Historically, engineering jobs required predominantly manual skills. In more recent years we have seen technology evolve and have a big impact on how and where those engineering skills are used. Today, there is now a higher demand for jobs that require a technical ability, for example coding, software development and digital design than perhaps for maintenance or building roles. However, new engineering projects will struggle to get off the ground without both these skill sets.
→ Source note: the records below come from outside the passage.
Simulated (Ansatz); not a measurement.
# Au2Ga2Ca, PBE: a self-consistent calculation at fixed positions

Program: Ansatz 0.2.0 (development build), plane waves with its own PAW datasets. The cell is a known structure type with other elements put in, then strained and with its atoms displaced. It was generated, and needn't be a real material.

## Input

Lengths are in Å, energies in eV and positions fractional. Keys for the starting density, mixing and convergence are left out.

As a result, many advertised jobs in engineering will state that a relevant degree is required. Some see the main purpose of university being to gain a degree, but there are many other valuable benefits that can be taken from the experience of university. For example, the social element gives you the opportunity to build rapport with your peers and helps to grasp the importance of having the ability to work together, teamwork is crucial within the engineering industry.  Practical work allows you to see how projects or technologies could work by application, whereas theory may give you a better understanding of ‘why’, potentially in a shorter space of time.

Students may decide to choose the less conventional route of attending university and going into industry straight from school, gaining hands on experience and relevant industry qualifications. This route is attractive as it provides you with the chance to ‘earn while you learn’ and avoid university debts. Completing an apprenticeship and work-based learning gives you both theoretical and practical experience with the option to gain high level qualifications. All level NVQs, HNC/HNDs are all accessible during apprenticeships and soon we may see degrees too. These qualifications are all recognised by employers.

When it comes to gaining employment there have been many arguments as to what matters the most. Will that degree help you to claim your dream job or will the years of experience enhance your application? Which of the two aspects will be more beneficial when growing your career and obtaining a higher salary? Some employers who value experience over education argue that higher education proves that you can succeed in academia but not necessarily in the field and that success in work is valued more in life than education. While employers with the preference to hire individuals with a degree argue that having hands on experience in a specific job may limit your future job opportunities, stating that you may gain more transferable skills while obtaining a degree.

My own experience of coming through the apprenticeship route, has given me many opportunities. I obtained two NVQs, a BTEC level 3 qualification and an HNC. I gained these engineering qualifications through workplace learning and was able to use my personal experiences working in the field to gain a greater understanding of my studies. I have qualifications in both mechanical and electrical-electronic engineering and I have been able to apply across the different sectors I have worked in. Throughout my career I have had many managers with differing educational backgrounds. I worked for a company where the CEO began as an apprentice, I have also had managers with PhDs, who are now Chief Engineers. I have worked with managers who have degrees that are in non-engineering subject and I have been a supervisor to engineers with higher qualifications than me.

The reality of the debate is that there is no ‘one size fits all’ profile when it comes to engineering. The preference would be based on the employers needs for the job role you are applying for. The positive thing about this is there is space for everyone in engineering, whatever your background. I have never felt restricted within or by my sector. I have gained transferable skills through work-based learning and obtained knowledge and understanding of engineering in all areas of work. The apprenticeship route worked well for me, but you may prefer to go to university and study at a higher level. It is important to find the best route for you!